By 1974 the Royal Oak launched two years earlier had become a slow-burn commercial success and an early reference for what would become the luxury steel sports watch category. Patek Philippe, the most conservative of the major Swiss houses, was watching the new category form and considering an entry. Patek had built its identity on gold dress watches (Calatrava, Golden Ellipse, complicated pocket watches); a steel sports watch ran against that identity. Philippe Stern, then in his early thirties as Henri Stern's son and the eventual head of the firm, championed the project against family scepticism.
According to Gérald Genta's own account, the design originated at lunch at the Hotel Beau-Rivage in Geneva during the 1974 Basel Fair. Genta noticed Patek Philippe executives at a nearby table; over the next five minutes he sketched a watch on the placemat based on a marine porthole he had been thinking about for some time. The case form was an oval rather than an octagon (Royal Oak), with two prominent hinged-looking "ears" on the case sides at 9 and 3 o'clock, references to the rotating-and-locking mechanism of a real ship's porthole. Genta sent the sketch to Patek the next week.
"One of the world's costliest watches is made of steel."- Patek Philippe original Nautilus 1976 launch advertising slogan
The watch that emerged through development was the reference 3700/1A, presented at the 1976 Basel Fair. Specifications: 42 mm steel case (the "Jumbo", 4 mm larger than the era's standard wristwatch and 3 mm larger than the Royal Oak 5402), integrated steel bracelet, horizontally embossed blue/grey dial, "PATEK PHILIPPE GENEVE" applied wordmark, and the JLC Cal. 920 automatic ultra-thin movement (the same base as the Royal Oak's Cal. 2121, though Patek-modified). The launch price was CHF 3,100; the marketing campaign featured the slogan "One of the world's costliest watches is made of steel".
The 1976 reception was lukewarm. Patek's traditional client base (older European families, established Swiss collectors) saw the steel sports concept as inappropriate for the maison; the new luxury sports market was still small. Annual production ran roughly 1,000-1,200 pieces through the 1980s, often sitting in dealer cases for months. The reference 3700 was discontinued in 1990 and replaced by the smaller (37 mm) 3711. By 1990s standards the original 3700 was viewed by collectors as an obscure curiosity; second-hand prices were low through the late 1990s.

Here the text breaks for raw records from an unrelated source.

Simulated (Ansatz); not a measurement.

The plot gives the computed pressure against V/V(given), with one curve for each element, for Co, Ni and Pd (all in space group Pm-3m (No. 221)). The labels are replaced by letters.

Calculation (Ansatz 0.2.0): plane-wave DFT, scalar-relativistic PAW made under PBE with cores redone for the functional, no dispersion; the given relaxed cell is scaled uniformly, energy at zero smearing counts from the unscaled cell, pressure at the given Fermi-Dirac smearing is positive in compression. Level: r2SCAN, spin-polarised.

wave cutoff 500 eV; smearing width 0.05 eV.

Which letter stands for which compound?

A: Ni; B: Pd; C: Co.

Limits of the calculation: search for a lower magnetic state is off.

The 21st-century reversal was dramatic. The 5711/1A launched in 2006 as the modern flagship: 40 mm steel case, blue dial with the original 1976 horizontal embossing, in-house Cal. 324 automatic. Sales were brisk; by the mid-2010s Patek demand had outstripped allocation; by 2018-2020 the 5711 had become the central object of the modern allocation-driven luxury watch market, with retail prices of CHF 30,000 and grey-market prices peaking near CHF 200,000 in April 2022. Thierry Stern (Philippe's son, current Patek president) discontinued the steel 5711 in 2021 in an attempt to reset the speculation pressure; the announcement created an immediate price surge as collectors raced to secure the last allocations.
The Nautilus today consists of the 5711 (discontinued 2021), the 5712 power reserve / moonphase, the 5980 chronograph, the 5990 travel-time chronograph, and the 5740 perpetual calendar; the modern flagship steel three-hander is the 5811/1G in white gold (replacement for the discontinued steel 5711, launched 2022). Vintage 3700 examples in original condition trade at CHF 80,000-CHF 250,000+; the original Tiffany & Co.-stamped 5711 last edition (170-piece run for the 175th anniversary of Tiffany, 2021) holds the highest auction price of any modern steel watch at USD 6.5 million (Phillips New York, December 2021).